How to compare lotteries, when one has higher probability of winning the jackpot, but another higher Expected Value?

Question

Table beneath shows that Pr(Keno's jackpot) > Pr(Grand's jackpot) > Pr(Lotto 6/49's jackpot). $\color{magenta}{\text{This Probability inequality tips you to buy Keno!}}$

But the Expected Value of 1

6/49 play $= \dfrac{$5E6}{13,983,816} - \$3 = -\$2.64$.

Grand play $= \dfrac{$7E6}{13,348,188} - \$3 = -\$2.48$.

Keno play $= \dfrac{$2.5E6}{2,147,181} - \$10 = -\$8.84$.

Hence, E(Keno) < E(6/49) < E(Grand) < 0. $\color{red}{\text{This Expected Value inequality tips you to buy Grand!}}$ Plainly, the outcomes from the $\color{magenta}{\text{Probability}}$ and $\color{red}{\text{Expected Value}}$ inequalities clash!

1. Intuitively, why does Keno have the highest probability, but Grand highest Expected Value? How do I intuit this contradictory information? Please unravel this cognitive dissonance that's freezing my brain!

2. Presuppose I can live snugly on any one of these jackpots, and fancy winning whichever one. How ought I construe the above computations? How ought I decide which lottery to buy?

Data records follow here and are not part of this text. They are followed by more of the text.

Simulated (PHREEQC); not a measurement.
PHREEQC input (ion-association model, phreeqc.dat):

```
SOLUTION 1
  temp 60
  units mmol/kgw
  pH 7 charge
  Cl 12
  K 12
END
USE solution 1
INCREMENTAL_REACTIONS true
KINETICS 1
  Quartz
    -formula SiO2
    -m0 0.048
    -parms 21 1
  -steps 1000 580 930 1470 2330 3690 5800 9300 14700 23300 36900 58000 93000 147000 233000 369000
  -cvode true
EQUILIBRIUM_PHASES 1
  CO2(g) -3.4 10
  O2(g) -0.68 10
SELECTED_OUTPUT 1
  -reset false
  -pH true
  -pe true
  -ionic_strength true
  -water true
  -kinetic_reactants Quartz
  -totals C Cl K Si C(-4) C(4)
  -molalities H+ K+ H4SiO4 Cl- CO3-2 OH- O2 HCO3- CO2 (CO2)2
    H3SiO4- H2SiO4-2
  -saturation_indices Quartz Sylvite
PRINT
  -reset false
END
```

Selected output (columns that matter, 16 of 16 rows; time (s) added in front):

Data for 3 lotteries from the Ontario Lottery and Gaming Corporation

	LOTTO 6/49	DAILY GRAND	DAILY KENO
Jackpot	\$5 million	\$1,000/day for life or \$7 million lump sum (I prefer lump sum.)	\$2.5 million
Odds of winning jackpot	$\dfrac1{13,983,816}$	$\dfrac1{13,348,188}$	$\dfrac1{2,147,181}$
Matching numbers required to win jackpot	6/6	5/5 + Grand Number	10/20 on a \$10 bet
Number pool	49	49 + Grand Number (7)	70
Number of plays one person can buy	10	5	2
Price per play	\$3	\$3	\$10

Answer 1

1. Such tradeoffs between higher probability of winning vs higher expected gain are found everywhere -- consider this toy example of a game that costs \$1 to play: you can win \$2 with 99% probability, or win \$980 with 1% probability. The expected values are 0.98 and 9.8 respectively, but people may prefer to play the first game because it's almost guaranteed to earn something. Compare this to investing in 1 index fund, vs hand-picking individual stocks that you think will do better. Something you may want to compute (if possible) is the variance, where higher variance is generally more risky.

2. If you're only buying 1 ticket then I would maximize P(any win) because expected value is not terribly relevant for a one-off event. Since you are allowed multiple "plays" per ticket, your odds will become 10/13983816, 5/13348188, and 2/2147181, meaning P(Keno) > P(649) > P(Grand). Personally, I would not play any of these because they're all negative expected value.